Remember, they did not have the Internet or even the telephone. Every petition signer had to be contacted by letter or in person. In Sheffield alone, Frances reported, the ladies collected 17,000 men's signatures and 24,000 women's.
Each petition held 150 to 200 signatures. Frances was present when all the petitions were combined into one. The movie Amazing Grace (Bristol Bay Productions 2006 and Twentieth Century Fox Home Entertainment 2007) has a climactic scene showing Wilberforce unrolling the combined petitions before Parliament. PG, worth watching.

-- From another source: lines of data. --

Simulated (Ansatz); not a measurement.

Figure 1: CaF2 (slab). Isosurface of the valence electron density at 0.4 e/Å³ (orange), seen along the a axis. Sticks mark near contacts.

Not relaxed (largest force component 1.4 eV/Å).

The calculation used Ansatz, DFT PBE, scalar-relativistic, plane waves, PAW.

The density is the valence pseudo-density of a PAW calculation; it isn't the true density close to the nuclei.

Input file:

On this day in 1643, Cromwell won the battle of Gainsborough. The English Civil War had begun the year before. Charles I had fled London with his family to Hull in Yorkshire, but being ejected from there, had set up in Nottinghamshire. The Rollestons of Nottinghamshire, who had in earlier times held royal office, now as simple squires raised a regiment in support of the king. This Frances Rolleston remembered as part of her family history.
Not all gentry supported the king, and not all commoners supported the war against the king. The situation was far too complicated for that. It included matters of religious freedom (especially concerning the Scottish Presbyterians and Charles I's efforts to formalize the Anglican liturgy) and political freedom (Scotland, Ireland and England were all involved) and the organization of the English government (changes to limit the king's power).
Two hundred years after the English Civil War had passed into history, Frances found it interesting enough to read about—for fun. This from a letter of 1856:
"For relaxation I am deeply engrossed, in my usual fashion, with two books at once, Carlyle's and Merls D'Aubigné's 'Cromwell,' one mad first-rate, the other pious, calm, second-ratism."
Here's a link to the Wikipedia article on the English Civil War.
On this day in 1834, the poet Samuel Taylor Coleridge died. Frances Rolleston mentioned Coleridge several times in her letters. We learn that when Frances bought that first volume of William Wordsworth's Lyrical Ballads, Coleridge's Rime of the Ancient Mariner was included. She read the Rime constantly "with ever increasing delight," and thought it eclipsed all the ballads as poetry. This is significant, since it was Wordsworth who was ever her favorite poet.
In a later letter, Frances recommends Coleridge's "exquisite poem," Lesson to Fathers," to a young mother. This was in response to her young son's remark, "If he was not to have gunpowder, why did they give him a cannon?" Frances complimented the boy as "a great philosopher" and suggested the poem because it agreed with the old proverb, "never say A, if you don't mean to say B."